The firm posted earnings before interest, taxes, depreciation and amortization of 1.3 billion euros for the period, falling by 4% versus a year ago and 3% below FactSet consensus estimates, analysts at Jefferies said.
Net income of 46 million euros also missed projections, as lower wind and solar generation dragged down profit at Endesa’s renewables unit by a 23% year-over-year.
Endesa, which is majority-owned by Italy’s Enel (BIT:ENEI), also argued that a proposed remuneration framework for power grid investments in Spain did not provide adequate incentives. The firm has been pushing to expand and update its power networks, a key point of discussion in Spain following a wide-spread blackout across the country and Portugal in late April.

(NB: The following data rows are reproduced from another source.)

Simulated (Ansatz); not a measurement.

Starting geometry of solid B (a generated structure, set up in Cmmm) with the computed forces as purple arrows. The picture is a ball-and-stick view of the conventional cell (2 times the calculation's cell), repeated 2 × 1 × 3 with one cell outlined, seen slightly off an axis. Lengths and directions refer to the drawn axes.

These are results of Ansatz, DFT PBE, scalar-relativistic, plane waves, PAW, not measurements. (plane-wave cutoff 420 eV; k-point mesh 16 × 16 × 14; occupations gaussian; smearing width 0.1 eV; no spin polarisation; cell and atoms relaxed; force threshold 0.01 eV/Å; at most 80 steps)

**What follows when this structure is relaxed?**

CEO Jose Bogas said a proposal from Spain’s competition and energy watchdog to raise the guaranteed return on investments in power grids to 6.46% would "seriously [jeopoardise] the level of investment Spain needs to achieve its decarbonization, increase electricity demand and grid investment goals," Reuters reported. Endesa had previously assumed the return would be set at 7.5%, the Jefferies analysts noted.
Endesa said it continues to expect to meet its financial targets this year, although analysts quoted by Reuters flagged that the company’s waning gas margins may dent its ability to hit those goals.